House prices in the UK continued to increase in the three months to October, as government schemes Help to Buy and Funding for Lending significantly reduced mortgage payment requirements, boosting buyer demand.
Mortgage lender Halifax said in a monthly survey that house prices increased by 6.9% annually in the three months to October. Analysts expected a 7% rise in house prices.
From the previous three months, house prices were up 1.6%, lower than the increases of 2.0-2.1% recorded in each of the previous four months.
House prices rose 0.7% for the ninth consecutive month in October, but the growth was below analysts' estimates of 0.9%.
Earlier, mortgage lender Nationwide said that home prices in the UK rose 5.8% on year in October, the fastest pace in more than three years. Furthermore, property tracking website Hometrack said the average asking price for a house in Britain rose 0.5% in October from the previous month, marking the ninth consecutive month of price increase.
"Demand has increased this year, putting upward pressure on house prices and increasing levels of activity," Halifax economist Martin Ellis said in a statement.
"Low interest rates, and higher consumer confidence supported by the increasing evidence that a sustainable economic recovery may now be underway, are helping to increase housing demand."

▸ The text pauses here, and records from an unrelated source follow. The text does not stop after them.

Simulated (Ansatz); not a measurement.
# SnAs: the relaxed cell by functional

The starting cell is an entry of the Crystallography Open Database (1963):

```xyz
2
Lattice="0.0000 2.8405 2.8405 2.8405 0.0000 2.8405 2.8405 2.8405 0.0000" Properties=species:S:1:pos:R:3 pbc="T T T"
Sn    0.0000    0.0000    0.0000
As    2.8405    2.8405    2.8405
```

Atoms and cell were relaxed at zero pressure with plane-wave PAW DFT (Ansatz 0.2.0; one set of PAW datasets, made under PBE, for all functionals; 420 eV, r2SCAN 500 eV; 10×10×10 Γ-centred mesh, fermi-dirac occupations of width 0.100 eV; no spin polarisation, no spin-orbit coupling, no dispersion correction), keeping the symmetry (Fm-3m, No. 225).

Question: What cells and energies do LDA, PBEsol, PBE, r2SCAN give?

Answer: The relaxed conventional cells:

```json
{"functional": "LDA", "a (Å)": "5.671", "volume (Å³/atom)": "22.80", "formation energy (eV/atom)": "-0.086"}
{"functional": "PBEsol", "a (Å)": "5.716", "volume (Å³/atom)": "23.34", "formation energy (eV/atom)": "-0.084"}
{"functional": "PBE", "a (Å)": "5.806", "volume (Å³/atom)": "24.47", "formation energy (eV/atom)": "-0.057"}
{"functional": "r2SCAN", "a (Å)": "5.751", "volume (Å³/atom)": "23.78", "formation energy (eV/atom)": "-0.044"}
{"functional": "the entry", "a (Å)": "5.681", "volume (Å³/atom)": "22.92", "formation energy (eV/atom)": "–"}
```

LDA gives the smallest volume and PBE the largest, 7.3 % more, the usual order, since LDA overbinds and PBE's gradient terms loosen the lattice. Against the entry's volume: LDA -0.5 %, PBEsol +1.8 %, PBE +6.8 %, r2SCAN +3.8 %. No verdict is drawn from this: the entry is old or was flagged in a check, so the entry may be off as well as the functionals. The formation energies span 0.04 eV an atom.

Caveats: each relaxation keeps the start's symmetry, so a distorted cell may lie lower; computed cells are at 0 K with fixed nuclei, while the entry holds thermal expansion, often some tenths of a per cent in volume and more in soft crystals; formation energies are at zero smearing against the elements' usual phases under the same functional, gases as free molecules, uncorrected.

Ellis noted that schemes, such as Funding for Lending and Help to Buy, have also boosted demand.
In 2012, the Bank of England launched Funding for Lending (FLS), which helps banks to provide loans at lower interest rates to businesses and individuals. The government also launched the Help to Buy Scheme, a support package for first-time buyers, which includes an interest-free equity loan of up to 20% of the property value.
Reduced Mortgage Payments
The schemes have helped potential home buyers by reducing mortgage rates and stimulating numbers of loans, which had dwindled.
In the three months to September, the number of mortgage approvals for house purchases, which is a leading indicator of completed house sales, increased by 11% from the previous quarter, according to the Bank of England.
Halifax also noted that the low level of mortgage payments in relation to income is helping to boost housing demand. In the third quarter of 2013, typical mortgage payments for a new borrower at the long-term average loan to value ratio, accounted for 27% of disposable earnings.
This is the lowest proportion since the second quarter of 1999 and well below the average of 36% over the past 30 years.